Question

Draw a circuit diagram of a transistor amplifier in CE configuration.
Define the terms:
(i) Input resistance and
(ii) Current amplification factor.
How are these determined using typical input and output characteristics?

Answer 1

Recall the common emitter configuration of a transistor amplifier. Also recall its circuit diagram, its V-I characteristics graph. Always remember, in common emitter configuration, the input current and the output voltage are taken as the independent variables, whereas the input voltage and output current are the dependent variables.

Complete step by step solution:
The circuit diagram of a transistor amplifier in Common-Emitter configuration is given by,

(i) Input resistance :- It is defined as the ratio of change in base-emitter voltage to the change in base current at constant ${V_{CE}}$ . The change in base-emitter voltage that is $\Delta {V_{BE}}$ and the change in base current that is $\Delta {I_B}$ can be calculated from the input characteristics of the transistor amplifier in CE configuration.
Mathematically, Input resistance is defined by,
${R_{iB}} = \left( {\dfrac{{\Delta {V_{BE}}}}{{\Delta {I_B}}}} \right)$ at constant ${V_{CE}}$
Where, $\Delta {V_{BE}}$ is the change in base-emitter voltage
$\Delta {I_B}$ is the change in the base current
${V_{CE}}$ is the collector-emitter voltage
For finding the input resistance, we have to mark a point P on the input characteristics and then draw a tangent at point P and then the reciprocal of slope AB will give us the input resistance.

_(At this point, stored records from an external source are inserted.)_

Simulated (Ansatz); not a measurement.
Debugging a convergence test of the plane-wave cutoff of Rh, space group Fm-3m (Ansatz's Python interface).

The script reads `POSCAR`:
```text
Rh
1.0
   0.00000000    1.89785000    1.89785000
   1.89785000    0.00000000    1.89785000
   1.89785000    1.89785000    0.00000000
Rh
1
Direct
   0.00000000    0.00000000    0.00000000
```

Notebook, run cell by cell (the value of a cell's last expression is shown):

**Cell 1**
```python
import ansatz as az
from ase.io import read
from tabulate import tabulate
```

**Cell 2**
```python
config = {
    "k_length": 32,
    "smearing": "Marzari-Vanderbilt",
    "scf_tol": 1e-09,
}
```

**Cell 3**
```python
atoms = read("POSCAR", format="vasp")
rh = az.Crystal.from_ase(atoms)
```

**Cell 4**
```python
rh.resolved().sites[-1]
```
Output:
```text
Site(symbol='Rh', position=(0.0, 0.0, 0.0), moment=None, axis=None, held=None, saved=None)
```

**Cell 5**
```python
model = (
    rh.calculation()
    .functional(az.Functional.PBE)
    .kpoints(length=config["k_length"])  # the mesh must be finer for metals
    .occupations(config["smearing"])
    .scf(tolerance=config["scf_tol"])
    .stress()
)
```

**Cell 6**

(ii) Current amplification factor :- It is defined as the ratio of the change in collector current to the change in the base current taking collector voltage constant. It is denoted by $\beta$
Mathematically, current amplification factor is defined by,
$\beta = \left( {\dfrac{{\Delta {I_C}}}{{\Delta {I_B}}}} \right)$ at constant $V_{CB}$.
Where, $\Delta {I_C}$ is the change in collector current.
$\Delta {I_B}$ is the change in the base current.

The value of current amplification factor is obtained from the Output characteristic graph that is $I_C$ versus $V_{CE}$ plot by using different values of $I_B$.

Note: The common-emitter configuration provides good current gain and voltage gain. As the input resistance is of very low value, a small value of $\Delta {V_{BE}}$ is enough to produce a large current flow of the base current. The current gain in Common Emitter connection is very high. This is the reason this circuit connection is mostly used in all transistor applications.